The United States' other near-term worries are at the core of the Wolfowitz letter. At issue is one of the frequency bands assigned to GPS. The central part of this band is currently used for both civilian and military GPS signals. In the future, though, a new military signal called M-code will be broadcast in two parts at the edges of the band, thus making it easier for the US to jam the open-access civilian signals in the middle without degrading its own military service.
The problem is that the GPS band is bracketed by two smaller ones, E1 and E2, which were assigned to Galileo at the World Radio communication Conference in 2000 and on which Galileo will broadcast its Public Regulated Service for official safety uses. This raises two issues for the Pentagon. One is that the Galileo signal on E1 and E2 might interfere with the M-code transmissions, though European analysts say that it won't. The other concern involves jamming. The US doesn't want third parties using positioning signals against its forces; that's why the Pentagon can jam its own civilian transmissions, and why it wants the ability to block Galileo's. But jamming signals in E1 and E2 might risk obstructing the M-code signal.

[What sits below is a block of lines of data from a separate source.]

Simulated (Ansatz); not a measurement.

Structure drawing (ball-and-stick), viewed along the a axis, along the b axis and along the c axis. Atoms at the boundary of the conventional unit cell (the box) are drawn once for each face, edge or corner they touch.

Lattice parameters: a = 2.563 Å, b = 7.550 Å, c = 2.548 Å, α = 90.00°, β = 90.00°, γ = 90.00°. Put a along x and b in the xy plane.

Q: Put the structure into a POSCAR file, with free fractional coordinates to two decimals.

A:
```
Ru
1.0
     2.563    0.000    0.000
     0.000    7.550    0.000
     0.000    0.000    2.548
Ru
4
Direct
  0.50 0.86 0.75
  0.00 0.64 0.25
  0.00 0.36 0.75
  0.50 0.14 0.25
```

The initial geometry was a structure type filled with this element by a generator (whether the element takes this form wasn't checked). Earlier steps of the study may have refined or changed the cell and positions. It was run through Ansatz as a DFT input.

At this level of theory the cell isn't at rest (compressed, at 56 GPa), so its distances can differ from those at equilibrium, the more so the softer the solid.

This hitch is particularly contentious because of the specific signal Europe has chosen to broadcast over E1 and E2. The Public Regulated Service will be used exclusively by governments, and while other Galileo signals may be withdrawn in times of crisis, the encrypted public service is designed to be always on. Although Galileo is not a military program, the regulated signals clearly have the potential for military use - that much is acknowledged by the fact that their receivers will be subject to export controls as "dual use" technologies. For someone with a suspicious mind, putting the encrypted signal onto the E1 and E2 bands, where it can hide in the M-code's skirts, looks like a way to make it unjammable.
Tony Pratt, a member of the commission's Galileo frequency working group and an adviser to the British government, says that Britain and much of the rest of the EU want to see the Public Regulated Service as far from the M-code as feasible. Even with such good will, though, jamming the public encrypted signals will require a sophisticated and expensive strategy for the US, since part of the M-code signal slops over onto E1 and E2. According to Keith McDonald of Navtech Consultants, who was scientific director for the Pentagon's satellite navigation programs in the early days of GPS, the Pentagon is talking about a price as high as $3 billion for the capability to jam Galileo - almost as much as the cost of the system to begin with - and a fair part of that would probably be spent on the technical difficulties of blocking the E1 and E2 bands.
It's not hard to see that this would be galling to the Pentagon. The United States spends a lot of time arguing with its European allies about their relatively paltry spending on defense; now here they are, spending lavishly on something for which they have no military need and which will cost the US billions in the bargain. And although Galileo isn't designed to be a military system, it could become one, just as a nation's roads and railways can become means of dispersing troops.
For Europe, the strategic benefits of building Galileo may not be realized for decades, if ever. So why build it now? Two reasons. One is that doing it later, when there might already be significant military disagreements across the Atlantic, could be even more provocative than embarking on the project today. The other is that the EU has a commercial window of opportunity. In 10 years or so, the US will launch a new generation of GPS satellites that may well offer civilian users a service as good as or better than Galileo's, making the market far harder to crack. The chance to get a nice economic boost, and at the same time buy a degree of strategic autonomy, will not be available for long.
So the EU is forging ahead — despite the fact that GPS services are already accessible to its citizens and, via NATO, to most of its armed forces; despite the fact that the US is deeply suspicious of the idea; despite the findings of a PricewaterhouseCoopers assessment that private industry isn't likely to foot its half of the project's 3.6 billion euro bill (so far, finance ministers have pledged more than 1 billion euros from public coffers); and despite the fact that there are plenty of other things on which European governments could blow those euros.
WHY NOW? BECAUSE IN 10 YEARS, TRANSATLANTIC TENSIONS MAY BE WORSE.
Whether the commercial returns the EU hopes to reap from its monster investment will materialize is unknown, yet experience suggests it's a good bet. Europe's decision not to cede the large airliner market to the US has given it Airbus, which this year threatens to overtake Boeing in market share of commercial jets. Its decision to start building its own launchers in the early 1970s — a time when the United States was aggressively lobbying the non-Soviet world to use its cheaper space shuttle for satellite launches — produced Ariane, now the most widely used commercial launch system in the world.
True, Ariane has never been a great business. Currently it is losing money, not least because of increasing competition from American manufacturers. But it illustrates a larger lesson that applies tellingly to Galileo. The benefits of Europe developing an independent launch system in Ariane have been felt around the world. When the space shuttle fleet was grounded after the Challenger accident in 1986 and then stopped taking commercial business, Ariane provided the satellite industry's only alternative — and gave American companies a way to launch payloads that would otherwise have been stuck on Earth. The United States may not want to lose its monopoly on satellite positioning signals, but in the long run, an arrangement in which the entire world depends on a single, monolithic technology can't be a wise one.